Image Credit: Spotify

Oskar Stål, the Vice President of Personalization at Spotify talks about how Spotify recommends listeners new songs based on those they love.

In an interview with Spotify For the Record, Oskar Stål talked about how personlization came to Spotify, how it works and where it’s going in the future. When the service launched 15 years ago, Spotify functioned more like a library, letting users find and play the songs they already knew and loved, but with tens of million of tracks available on-demand, streaming opened up possibilities that the online music stores before them could never have done.

Perhaps the best examples of personalization and a favourite feature among fans are Spotify’s discovery playlists Discover Weekly and Release Radar. Updated every Monday, Discover Weekly is a collection of unheard songs based on the songs you love, while Release Radar, updated every Friday, is a collection of new songs from the artists you love. Both playlists are perfect for finding new music tailored to you. But personalization on Spotify doesn’t end there. The music streaming service has personalization baked into the experience from the home page the moment you sign up.

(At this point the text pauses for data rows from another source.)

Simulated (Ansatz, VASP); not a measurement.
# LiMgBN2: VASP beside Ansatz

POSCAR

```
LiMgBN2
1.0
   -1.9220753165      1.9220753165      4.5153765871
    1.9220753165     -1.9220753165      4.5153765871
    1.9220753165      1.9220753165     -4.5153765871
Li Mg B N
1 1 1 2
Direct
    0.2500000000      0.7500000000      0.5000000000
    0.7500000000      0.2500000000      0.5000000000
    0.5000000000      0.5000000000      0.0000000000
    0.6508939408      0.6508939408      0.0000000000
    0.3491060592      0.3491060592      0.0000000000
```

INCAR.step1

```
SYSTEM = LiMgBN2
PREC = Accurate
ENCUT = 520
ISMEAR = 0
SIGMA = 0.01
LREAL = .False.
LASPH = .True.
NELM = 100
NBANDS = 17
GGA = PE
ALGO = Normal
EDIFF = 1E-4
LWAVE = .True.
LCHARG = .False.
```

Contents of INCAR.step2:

Spotify are constantly working on new and exciting ways to implement personalization across the platform. Launched earlier this year and updated daily, Spotify Mixes is a hub of playlists sorted into genres, artists and decades that you’ve shown an interest in. Each playlist is full of songs you love and the ones Spotify thinks you’ll love. Launched just last month, Spotify Blend merges two listeners’ taste profiles to form a playlist updated daily that combines the favourite tunes of both users. The most recent feature Spotify Enhanced is a toggle that adds suggested new songs that fit well into your custom-made playlist.

Image Credit: Spotify

Perhaps you’re a 46-year-old dad with three kids and no time to discover music by yourself, or a student looking for inspiration. It’s most helpful when you’re served something up and know it will be a mix of what you like and what you might like. Then you’ll stay for more.

If we really wanted to make you stay on the app three more minutes, we would play your favorite song. All we’d ever have to do is play your favorite 20 songs on a loop. But that would mean you’re not discovering anything, and you’d eventually get tired and bored of the audio experience.

Oskar Stål, Vice President of Personalization, Spotify
Image Credit: Spotify

Personalization goes deeper, with editorial curated playlists offering up the perfect playlist for every occasion without have to trawl through endless songs.

Songs to Sing in the Car might not look personalized, but it is. Each person is seeing music that fits that categorization, but that is also in line with what they enjoy listening to. In fact, there isn’t just one Spotify experience. There’s more like 365 million different experiences—one for each user—that’s deeply personalized to their wants and needs.

Oskar Stål, Vice President of Personalization, Spotify

How does personalization on Spotify work?

Personalization on Spotify uses machine learning. Improving over time, each song is recommended using a complex code-based system with thousands of inputs.

Imagine you and another person have similar music tastes. You have four of the same top artists, but your fifth artists are different. We would take those two near-matches and think, ‘Hmm, maybe each person would like the other’s fifth artist’ and suggest it. Now imagine that process happening at scale—not just one-on-one, but thousands, millions of connections and preferences being considered instantaneously, and always updating. Every day, half a trillion events, whether they are searches, listens, or likes, take place on Spotify, powering and guiding our machine learning system.

Breakthroughs in machine learning have really allowed us to rethink how we can help users discover new audio content. While in many instances machine learning has remained focused on solving for the immediate click—‘You like this song. Let me offer you more of the same kind of music’—we’re now able to better understand content and the ways listeners and creators relate to it.

Oskar Stål, Vice President of Personalization, Spotify

The future of personalization at Spotify

As they continue to dominate the market, Spotify sees opportunities for further personalization in podcasts. However Spotify stress it’s much harder to gage whether listeners are enjoying a show or episode as it takes longer than the typical 20 seconds it takes for most to judge a song.

We’re investing heavily in developing the world’s best-recommendation algorithms to power connections between podcasters and listeners. We already have a really good system in place thanks to over 10 years recommending music, and it turns out that we can even predict what kinds of podcasts a listener might enjoy based on their taste in music.

Oskar Stål, Vice President of Personalization, Spotify

Personalization on Spotify doesn’t only benefit the listener. Spotify provides a fantastic opportunity for smaller artists to break into the mainstream and develop a global audience.

Personalization is really a two-way street. The insights we’ve gathered allow us to see that there might be a Finnish artist who has music that would be a hit in Latin America. And we have the opportunity to bring that music to those listeners in Latin America through our personalization channels. This then introduces the artist to a more global audience that might not have been able to discover them on their own.

Personalization is essential to the listening experience. What we’re really working towards is creating a more holistic understanding of listeners by optimising for long-term satisfaction rather than for short-term clicks, offering them a more fulfilling content diet. Listeners are on a journey of discovery, and we want to help them have the best experience as they discover the millions of audio content available on Spotify.